During the presidential campaign, Trump was initially critical Carson, at one point saying Carson had a "pathological temper."

“If you’re a child molester, a sick puppy, a child molester, there’s no cure for that. There’s only one cure and we don’t want to talk about that cure, that’s the ultimate cure," Trump said during an Iowa rally. "No there’s two, there’s death and the other thing. But if you’re a child molester, there’s no cure, they can’t stop you. Pathological, there’s no cure."

Shortly after dropping his presidential bid, Carson endorsed Trump and become a close ally and surrogate.
 
Carson's lack of experience relating to the activities of HUD has led some to express concern over his appointment.
 
“With many qualified Republicans to choose from with deep knowledge of, and commitment to, affordable housing solutions for the poorest families, and with the housing crisis reaching new heights across the country, Dr. Carson’s nomination to serve as HUD Secretary is surprising and concerning,” National Low Income Housing Coalition President Diane Yentel said in a statement, according to The Washington Post.
 
Carson last year slammed a rule by the Obama administration mandating cities and towns to report racial bias in their housing patterns.

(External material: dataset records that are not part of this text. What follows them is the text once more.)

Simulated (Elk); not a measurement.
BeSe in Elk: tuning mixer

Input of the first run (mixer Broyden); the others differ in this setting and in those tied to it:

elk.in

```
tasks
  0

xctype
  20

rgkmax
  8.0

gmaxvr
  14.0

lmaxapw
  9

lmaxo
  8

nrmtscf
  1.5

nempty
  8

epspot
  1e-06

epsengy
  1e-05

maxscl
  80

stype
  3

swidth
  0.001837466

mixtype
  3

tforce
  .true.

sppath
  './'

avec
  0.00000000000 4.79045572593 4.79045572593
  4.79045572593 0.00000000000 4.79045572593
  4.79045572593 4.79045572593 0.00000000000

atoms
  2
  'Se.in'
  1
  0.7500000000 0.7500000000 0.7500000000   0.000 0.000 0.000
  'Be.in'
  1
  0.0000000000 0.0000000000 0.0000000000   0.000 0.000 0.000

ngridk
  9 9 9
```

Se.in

“These government-engineered attempts to legislate racial equality create consequences that often make matters worse,” Carson wrote in the Washington Times. “There are reasonable ways to use housing policy to enhance the opportunities available to lower-income citizens, but based on the history of failed socialist experiments in this country, entrusting the government to get it right can prove downright dangerous.”

This report was updated at 7:30 a.m.